Probability question involving colored dice This question is really getting to me, a friend of mine has suggested a solution but I believe it is incorrect.
Anyway here's the question: 

You throw 9 coloured dice. Every dice has 2 white sides, 2 red sides and 2 blue sides. What is the chance to get every color three times?

I'd be over the moon if you can help me find the solution as it's been getting to me. Thanks.
 A: Since each colour is on two sides, the probability for each colour on each die is $1/3$. (Unfortunately we can't say that the dice are equivalent to $3$-sided dice because there's no such thing.)

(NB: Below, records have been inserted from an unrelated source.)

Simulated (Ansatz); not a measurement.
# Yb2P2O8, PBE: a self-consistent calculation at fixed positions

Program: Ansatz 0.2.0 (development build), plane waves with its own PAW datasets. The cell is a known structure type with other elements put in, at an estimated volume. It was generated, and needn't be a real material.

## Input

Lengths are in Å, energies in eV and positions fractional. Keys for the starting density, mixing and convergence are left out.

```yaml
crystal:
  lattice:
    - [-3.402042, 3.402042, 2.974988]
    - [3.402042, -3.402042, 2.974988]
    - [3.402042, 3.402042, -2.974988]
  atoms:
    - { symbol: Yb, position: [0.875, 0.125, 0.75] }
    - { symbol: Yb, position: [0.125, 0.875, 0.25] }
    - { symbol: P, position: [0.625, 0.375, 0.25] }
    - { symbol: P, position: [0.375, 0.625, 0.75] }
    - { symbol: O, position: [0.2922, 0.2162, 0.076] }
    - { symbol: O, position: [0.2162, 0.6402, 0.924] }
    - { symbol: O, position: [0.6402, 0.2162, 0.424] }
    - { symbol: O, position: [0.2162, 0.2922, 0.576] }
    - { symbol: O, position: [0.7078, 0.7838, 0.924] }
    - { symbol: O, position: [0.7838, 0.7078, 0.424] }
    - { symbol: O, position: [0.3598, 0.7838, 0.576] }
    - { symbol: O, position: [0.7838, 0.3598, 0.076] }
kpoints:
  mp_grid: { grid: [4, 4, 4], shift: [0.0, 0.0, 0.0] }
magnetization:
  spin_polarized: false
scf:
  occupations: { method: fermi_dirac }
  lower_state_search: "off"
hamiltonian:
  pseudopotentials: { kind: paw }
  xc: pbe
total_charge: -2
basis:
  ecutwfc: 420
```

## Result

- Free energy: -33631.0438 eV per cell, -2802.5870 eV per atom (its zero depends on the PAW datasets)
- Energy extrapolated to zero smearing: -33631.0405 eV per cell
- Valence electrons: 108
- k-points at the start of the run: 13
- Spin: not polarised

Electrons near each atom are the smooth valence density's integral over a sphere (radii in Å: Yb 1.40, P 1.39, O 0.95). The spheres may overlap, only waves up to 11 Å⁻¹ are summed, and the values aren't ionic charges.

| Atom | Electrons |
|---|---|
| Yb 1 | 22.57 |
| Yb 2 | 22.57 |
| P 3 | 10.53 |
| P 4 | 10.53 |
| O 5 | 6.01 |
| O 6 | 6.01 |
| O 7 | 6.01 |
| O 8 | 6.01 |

The probability to get every colour thrice is the number of ways of colouring nine dice with three dice coloured in each colour, over the number of ways of colouring nine dice with three colours. The latter is simply $3^9$, and the former is the multinomial coefficient
$$
\left({9\atop3,3,3}\right)=\frac{9!}{3!3!3!}=1680\;,
$$
so the probability is
$$
\frac{1680}{3^9}=\frac{560}{3^8}=\frac{560}{6561}\approx0.085\;.
$$
A: The probability we get exactly $3$ white is, by the standard "binomial distribution" formula, equal to 
$$\binom{9}{3}\left(\frac{1}{3}\right)^3 \left(\frac{2}{3}\right)^6.$$
Given that we got exactly $3$ blue, the number of red is equal to $3$ with probability
$$\binom{6}{3}\left(\frac{1}{2}\right)^3 \left(\frac{1}{2}\right)^3.$$
Multiply. There is some simplification, since the $\left(\frac{1}{2}\right)^6$ in the second expression cancels the $2$'s in the first. And the product 
$\binom{9}{6}\binom{6}{3}$ "simplifies" to $\dfrac{9!}{(3!)^3}$.